Cutting it. Will a metal cutting bandsaw cut the stuff ok? Or do I need to attack it with the angle grinder?

Golf cart leaf springs are kinda "springy", is that from their smaller size, or a different composition? Would that make them tougher or less than car or truck springs? Either way, no doubt a lot harder than the current steel in question. Is harder even the proper term? Higher carbon content be more precise? Something else?

Does the heat from welding it affect it's hardness any?

Would it need any heat treating after the welding?

I'm thinking build the shoes pretty much as planned, but weld a piece of leaf to the face of the shoe attacking the gravel.

Just goes to show, being old has given me lots of experience, but not in everything. LOL
 
The advantages of using old springs are. 1 they are usually available free. 2. spring steel is usually very good quality.

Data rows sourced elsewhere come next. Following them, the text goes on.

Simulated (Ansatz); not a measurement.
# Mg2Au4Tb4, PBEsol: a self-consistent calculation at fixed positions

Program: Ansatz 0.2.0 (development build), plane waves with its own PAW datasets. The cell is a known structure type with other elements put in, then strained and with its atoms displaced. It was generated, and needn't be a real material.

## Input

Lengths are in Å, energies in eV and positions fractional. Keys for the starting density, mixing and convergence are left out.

4 Depending on the heat treatment you can make it really very hard and can be honed to a fine edge, as in a knife.

Or you can draw the temper a little more and end up with it being very tough, so it won't break, that will make excellent ripper blades, you can still hardface them for extra wear ability. that is the way I would go.

You should be able to cut spring steel with HSS blades but you could also anneal it before working on it and then re harden it after hardening draw the temper so you can just file it.
 
This may be off base but I looked at purchasing a DR grader for my driveway at one time. They have a row of ripper teeth to loosen the gravel. Funny thing is they sure looked like brazed carbide lathe tools welded to a bar. Like this

View attachment 278048
OK, now I know what I found in the dirt. The shank sparked as tool steel, similar to A2, and the wear insert on the end sparked as carbide. But, it didn't look like a lathe tool at all. Maybe if I can find it in the junk box, it can be repurposed into some kind of form tool.
 
Bob,

Dug the leaf springs out of the toss 'em barrel, looks like a perfect size for my application.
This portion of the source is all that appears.